So early this morning I couldn't sleep and I ended up writing an article on flickr in one of the many "what lens should I buy" discussions that goes on there.  I have noticed, in my days on flickr, that certain pieces of equipment and certain techniques have a following, and often get recommended simply because of the following rather than because the equipment/technique is actually suited to the purpose of the person asking.  In an effort to supply a counterbalancing opinion, I found myself in need of trigonometry.

The Argument

One such "cult" item is the "nifty fifty" (the EF 50mm f/1.8) lens made for Canon EOS cameras.  It is very sharp, very fast, and very cheap ($80).  If you are on a tight budget (or even if you aren't) it makes sense to have one for your EOS camera unless you have a better 50mm prime, or don't need a 50mm prime.

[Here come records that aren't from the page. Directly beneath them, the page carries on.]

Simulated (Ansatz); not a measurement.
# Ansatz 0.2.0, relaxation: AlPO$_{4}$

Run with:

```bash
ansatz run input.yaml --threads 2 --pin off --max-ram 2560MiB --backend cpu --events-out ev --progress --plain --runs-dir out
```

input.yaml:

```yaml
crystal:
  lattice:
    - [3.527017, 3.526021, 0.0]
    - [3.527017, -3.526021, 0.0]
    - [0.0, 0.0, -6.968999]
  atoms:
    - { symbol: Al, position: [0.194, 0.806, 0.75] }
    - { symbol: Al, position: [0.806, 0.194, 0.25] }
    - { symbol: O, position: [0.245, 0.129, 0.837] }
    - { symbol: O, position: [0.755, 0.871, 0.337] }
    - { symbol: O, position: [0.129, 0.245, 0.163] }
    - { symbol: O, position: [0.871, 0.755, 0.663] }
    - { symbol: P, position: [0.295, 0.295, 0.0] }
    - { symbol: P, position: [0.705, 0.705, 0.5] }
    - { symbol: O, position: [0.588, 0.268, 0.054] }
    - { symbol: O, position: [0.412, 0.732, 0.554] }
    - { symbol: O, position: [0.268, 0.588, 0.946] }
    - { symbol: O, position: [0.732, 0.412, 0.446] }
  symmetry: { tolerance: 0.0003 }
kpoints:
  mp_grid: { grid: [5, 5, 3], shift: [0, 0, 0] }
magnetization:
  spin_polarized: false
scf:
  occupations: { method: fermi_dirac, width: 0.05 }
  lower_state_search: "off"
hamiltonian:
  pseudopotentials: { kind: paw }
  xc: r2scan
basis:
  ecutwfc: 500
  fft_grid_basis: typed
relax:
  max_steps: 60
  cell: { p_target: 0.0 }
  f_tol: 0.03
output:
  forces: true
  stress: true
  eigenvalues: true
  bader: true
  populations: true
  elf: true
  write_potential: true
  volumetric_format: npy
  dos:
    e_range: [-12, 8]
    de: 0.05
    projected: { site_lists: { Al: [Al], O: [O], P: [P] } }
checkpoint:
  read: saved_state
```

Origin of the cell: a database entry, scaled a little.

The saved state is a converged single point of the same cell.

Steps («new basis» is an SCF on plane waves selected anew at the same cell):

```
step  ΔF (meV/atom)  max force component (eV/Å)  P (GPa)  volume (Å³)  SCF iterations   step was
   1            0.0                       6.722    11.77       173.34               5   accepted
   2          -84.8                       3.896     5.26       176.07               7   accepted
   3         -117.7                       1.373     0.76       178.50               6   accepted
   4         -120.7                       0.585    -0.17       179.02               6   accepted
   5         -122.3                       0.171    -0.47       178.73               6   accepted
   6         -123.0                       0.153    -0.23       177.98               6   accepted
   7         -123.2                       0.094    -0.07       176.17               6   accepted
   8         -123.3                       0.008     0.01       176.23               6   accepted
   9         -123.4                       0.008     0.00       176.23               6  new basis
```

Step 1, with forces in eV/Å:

While I will not argue that it is probably one of the best value-for-money lenses, it is not versatile at all, and yet it seems to get hailed as a magic-bullet lens.  I regularly see people making claims like "it never comes off my camera".  And after having used it myself, I can only conclude that these people shoot one type of thing and one type of thing only, or it never comes off because they don't own any other lenses.

There is a certain love affair with the 50mm focal length because it was the standard focal length for 35mm film for decades.  But in the age of digital SLR cameras, things are different for the less expensive consumer DSLRs.  These DSLR's tend to use an image sensor that is smaller than 35mm film.  The APS-C style sensor, or crop sensor, does not render the entire image cast by a standard lens, but only a smaller piece in the center.  This results in an apparent magnification factor of 1.6.  Hence if you put a 50mm lens on a crop-sensor camera, it's like working with an 80mm lens (50 x 1.6 = 80).  The end result is a smaller-than-expected "field of view" (FOV).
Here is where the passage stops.